Re: Reading List: Alfred Bester (The Demolished Man)
January 26, 2006 · by Burley Grymz · Permalink · comment on this post in the forum · Category: Original Version, books
In 1951 The Catcher in the Rye was published. James Stewart, Spencer Tracey, William Holden and Louis Calhern lost out on the Best Actor Oscar to Jose Ferrer, winning for Cyarno de Bergerac [note: a story in the public domain]. Seoul fell to communists. The Rosenbergs were sentenced to death for treason. The first color television was introduced into the states, and the UNIVAC I mainframe computer was announced--the next year it became famous for successfully predicting the outcome of the US presidential election. Johnnie Ray released "Cry," possibly the first rock n' roll record. Leo Fender patented his Fender Esquire (later Telecaster) guitar, and Alfred Bester's novel The Demolished Man was published.

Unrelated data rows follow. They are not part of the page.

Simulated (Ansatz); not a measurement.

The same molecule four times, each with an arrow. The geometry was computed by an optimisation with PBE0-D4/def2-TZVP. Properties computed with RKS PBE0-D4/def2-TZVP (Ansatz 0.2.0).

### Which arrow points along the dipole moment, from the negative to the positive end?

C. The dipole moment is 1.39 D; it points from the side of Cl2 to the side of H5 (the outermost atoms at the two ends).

Why the history lesson? Whenever I look at a historical event--like the publishing of a book--I like to put it into context. All of the events I mentioned, when I think about them, firmly place me in the beginning of the 50s. You can see the decade unfurling in front of you--cold war, literature, music. But Bester kind of existed outside of time, it would seem. Reading this novel gives you very few clues to it's publishing date.
Shockah lent me the two Alfred Bester books he talked about recently since I had never read them, and I was terrifically impressed. This may be old hat to some of you--Oh, sure, Bester. I covered him in Sci-Fi 101--but everybody has gaps in their knowledge in some ways, and obviously Bester was mine.
What Bester does so magnificiently is to capture language. His multiple written puns for names, as mentioned by Shockah, include @kins, ¼mane, Wyg&. His conceits--that there are people who can read each others thoughts--are not clumsy concepts, but deeply thought out systems that take into account humans and how we departmentalize and organize.
So his psychics have a rigidly hierarchical society, with different grades depending on talent and ability. The higher abilities have tremendous wealth and power--so, necessarily, politics plays a large roll in their choices and actions. He never loses site of the human frailties within these bureaucracies.
Like Shockah I don't want to give anything away, but again I would like to impress how this is a novel that it is nearly impossible to place the time period that it was written. Only one thing gives it away, and that is the way that Bester handled his women. They are extensions of 50s women, and carry the cultural assumptions from that period--and not women who had gone through the three decades that followed, with the huge cultural shifts that happened. Even some characters sexual liberation was born out of a society of subordinate social roles, and not out of an independence movement, and the social gains and complexities that arose from it. This is a quibble insomuch as the women didn't read as well to me, but I'm not implying that Bester should have known better--and this is only a minor point in an otherwise brilliant book. Only one female character didn't read like that to me--Wyg&, who seemed much more contemporary.
So for those of you, like me, who have somehow missed this book--you get both of us pitching it with high recommendations. It'll keep you guessing, and wanting to set aside everything else so you can read it.